David Fowkes of GeoSLAM explains how SLAM technology is helping construction teams around the world build a detailed picture of sprawling and complex historic structures ahead of restoration
The restoration of one of Budapest’s distinctive landmarks is certainly good news for a city that last year attracted around 4.6m overnight visitors, almost double the number who stayed in 2009.
Standing on top of Gellért Hill, the Citadella is a 19th century fortress dating back to the Habsburg era, with a commanding view out over the city and the Danube River. Over the years, it had fallen into disrepair – now it is getting a new lease of life as part of a major three-year redevelopment programme to create a visitor attraction which includes a park and museum.
Although a press conference held in June signalled the official start of the project, the preparations began long before that. With work due to begin in the autumn, surveyors from Budapest-based firm Burken has already captured and processed the site data needed to create a detailed 3D representation of the structure, which is close to the iconic Liberty Statue.
Mapping a historic site like this can be difficult for surveying teams. The building could be unlike anything they have encountered before, and accurate and up-to-date floor plans and elevation drawings may be unavailable. Narrow staircases and passageways, as well as poor lighting, structural weaknesses and uneven floors, make some areas inaccessible and possibly dangerous too.
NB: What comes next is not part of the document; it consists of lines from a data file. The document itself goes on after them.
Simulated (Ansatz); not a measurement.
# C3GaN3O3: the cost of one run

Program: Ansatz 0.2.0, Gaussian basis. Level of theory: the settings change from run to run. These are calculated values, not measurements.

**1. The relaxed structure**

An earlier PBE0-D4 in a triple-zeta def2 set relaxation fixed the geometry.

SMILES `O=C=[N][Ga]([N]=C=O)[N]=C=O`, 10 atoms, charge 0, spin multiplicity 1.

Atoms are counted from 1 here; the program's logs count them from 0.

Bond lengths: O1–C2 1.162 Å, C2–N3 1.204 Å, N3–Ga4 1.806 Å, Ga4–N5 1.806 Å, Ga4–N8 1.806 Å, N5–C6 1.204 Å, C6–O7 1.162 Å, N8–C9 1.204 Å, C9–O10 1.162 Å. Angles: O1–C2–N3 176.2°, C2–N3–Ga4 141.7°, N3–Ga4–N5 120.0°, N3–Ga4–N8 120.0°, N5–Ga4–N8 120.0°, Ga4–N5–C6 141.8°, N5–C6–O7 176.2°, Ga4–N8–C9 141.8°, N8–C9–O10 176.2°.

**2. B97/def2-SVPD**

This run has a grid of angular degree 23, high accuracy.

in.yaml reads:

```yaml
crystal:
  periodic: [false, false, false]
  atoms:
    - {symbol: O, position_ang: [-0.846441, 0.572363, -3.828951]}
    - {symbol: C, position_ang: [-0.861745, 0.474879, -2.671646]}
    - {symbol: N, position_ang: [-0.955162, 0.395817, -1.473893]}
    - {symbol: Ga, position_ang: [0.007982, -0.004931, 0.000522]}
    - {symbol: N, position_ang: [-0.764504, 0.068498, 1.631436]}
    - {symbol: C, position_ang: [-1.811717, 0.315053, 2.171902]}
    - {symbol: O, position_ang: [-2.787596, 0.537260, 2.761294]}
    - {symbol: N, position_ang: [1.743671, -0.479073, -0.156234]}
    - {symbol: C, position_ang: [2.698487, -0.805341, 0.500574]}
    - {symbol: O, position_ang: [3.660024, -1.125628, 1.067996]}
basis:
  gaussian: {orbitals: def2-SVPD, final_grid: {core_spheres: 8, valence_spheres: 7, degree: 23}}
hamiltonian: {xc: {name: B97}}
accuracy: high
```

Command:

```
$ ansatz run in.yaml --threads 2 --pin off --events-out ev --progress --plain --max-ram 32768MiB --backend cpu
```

3D remote laser scanning using GPS is a common solution in unstable and difficult-to-reach places such as quarries and opencast mines. But lack of coverage inside buildings and underground mean that GPS-enabled devices are unsuitable for many construction projects, including restoration work.
The Citadella was designed to be impenetrable and its sprawling structure, covering an area of around 13,000 sq m, meant that surveying the site could be a challenge – but it was one the team at Burken was more than capable of rising to.
No strangers to complex sites, its surveyors have previously worked on Budapest’s Castle Garden Bazaar (a short walk from the Citadella) and deep underground in mines and nuclear waste storage facilities. They knew they would need specialist equipment to map the Citadella’s vast courtyard and labyrinthine network of tunnels, turrets, alcoves and bunkers, so they enlisted our support early on.
Using SLAM technology
One reason why Burken has become an expert in mapping historic sites like these is because it was an early adopter of SLAM (Simultaneous Localisation and Mapping) technology. First developed in the robotics industry, the SLAM algorithm powering our devices means they are capable of scanning indoor, enclosed and otherwise difficult-to-reach places, where there is no GPS coverage.
Unquestionably, mobile scanners would allow the team to map the structure far quicker compared to using terrestrial devices, which would also help to reduce project delivery times.
In fact, the team scanned historic site, the Citadella in just 30 minutes – a fraction of the time it would once have taken to capture the same data using traditional surveying methods. Not only that but older equipment can also be unwieldy, making it unsuitable for tight spaces anyway.
Depending on the device used, a ‘walk and scan’ method of data collection allows operators to capture 300,000 points per second and record distant features at a range of 100 metres.
Structures can be scanned in minutes or hours, not days and weeks, which saves time and money, while reducing the amount of time someone spends in a potentially hazardous environment. In fact, the latest handheld scanners allow you to digitally capture 3D data 10 times faster than traditional scanners, with post-processing complete in three-quarters of the time. So reliable is the technology that only one site visit is needed, though a second or third scan can easily be undertaken if the project demands it.
Handheld scanners enable surveying teams to capture every nook and cranny of a building, but where confined or hazardous spaces require hands-free movement, they should be able to mount them to a pole or backpack too.
Once collected, the data is processed to create an accurate 3D map using BIM (with costs and timescales included) that can be shared with stakeholders at every stage.
While it is always rewarding to see a new project get off the ground, the restoration of a unique building like the Citadella is particularly so. Once complete, it will take its place among Budapest’s well-known attractions, including Buda Castle, and add to its already rich heritage.
Digital technology, including mobile scanning and BIM, is changing the face of construction, from new builds to historic sites, enabling partners to work collaboratively to reduce delivery times and costs, increase safety standards and engage stakeholders.
Where margins are tight and the public is watching closely, as is usually the case with projects of this nature, technology like SLAM helps to ensure they are feasible before work gets underway and then stay on track to deliver value-for-money.